A number of Middlesex MPs possessed close ties with important landowners of the region, in their majority (albeit not exclusively) religious rather than lay. By the time of his last return Anne was serving as bailiff of the abbot of Waltham’s liberty and as steward of the manor of Walthamstow Thony for Richard Beauchamp, earl of Warwick. Green was steward of the estates of Philip Morgan, bishop of Ely, while Tanfield held a similar post under two successive bishops of London (Robert Gilbert and Thomas Kemp). Thomas Frowyk II was greatly in demand: a feed councillor of Bishop Kemp, he also served as steward of the abbess of Syon’s lordship of Isleworth and of the estates of Westminster abbey. Ash likewise served Syon abbey, as steward of the abbey estates in his native Devon (and held similar appointments in the service of the King’s one-time tutor, the Beauchamp earl of Warwick, and of William, Lord Zouche). In no instance, however, is there any suggestion that these lords played a part in securing their clients’ return to Parliament.
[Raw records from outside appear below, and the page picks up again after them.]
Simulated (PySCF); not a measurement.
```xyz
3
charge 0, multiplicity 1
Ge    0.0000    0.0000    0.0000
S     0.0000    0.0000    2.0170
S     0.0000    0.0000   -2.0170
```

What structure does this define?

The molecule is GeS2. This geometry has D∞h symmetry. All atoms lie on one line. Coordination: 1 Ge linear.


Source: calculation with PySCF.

It was a mark of the remarkably cohesive gentry community of Middlesex and the domination of the county’s parliamentary representation by its members, that the men who sat in the Commons for Middlesex also played their part in the elections in the county court and set their seals to the sheriff’s indentures. Thus, Green was so recorded on 15 occasions between 1411 and November 1449, Sir Thomas Charlton 13 times between 1411 and 1442, Thomas Frowyk I 11 times between 1417 and 1442, and Wroth nine times between 1420 and 1449. Shorditch’s and Maidstone’s presence is recorded at six Middlesex elections each, Lematon’s and Somer’s at four, and Thomas Charlton and Thomas Frowyk II were each present on two occasions. Ash attested three Middlesex indentures, but had previously been wont to do so in Devon. Myrywether’s presence is recorded only once, at the elections of 1460, but it is likely that his true record, like that of Henry Frowyk II (who attested five elections between 1447 and 1478) is obscured by the loss of most of the election returns of Edward IV’s reign. Somewhat exceptional were Warner, who as under sheriff attended the court ex officio, and Anne, whose two documented attendances at the Middlesex county court were probably also motivated by tenure of office. Only Gawtron, Somerset and Tanfeld, as far as it is possible to tell, never witnessed a Middlesex election (although the last was present at a minimum of two in his native Northamptonshire).
- 1. PROME, x. 269; SC8/24/1195; Statutes, ii. 228.
- 2. PROME, x. 360-1.
- 3. PROME, x. 474-5; Statutes, ii. 267-8.
- 4. PROME, xi. 184; Statutes, ii. 291.
- 5. E179/238/90; 240/269.
- 6. VCH Mdx. i. 156-204.
- 7. Ibid. vi. 1.
- 8. C219/13/1-5; 14/1-5; 15/1-2, 4, 6; 16/1-2, 5-6; 330/24.
- 9. C219/12/5.
- 10. C219/13/1-5; 14/1.
- 11. The identity of the Mdx. under sheriffs for 1448-9 and 1449-50 has not been established.
- 12. E179/238/90; 240/269; S.L. Thrupp, Merchant Class Med. London, 378, 381.
- 13. E159/212, recorda Hil. rot. 14(vi)d.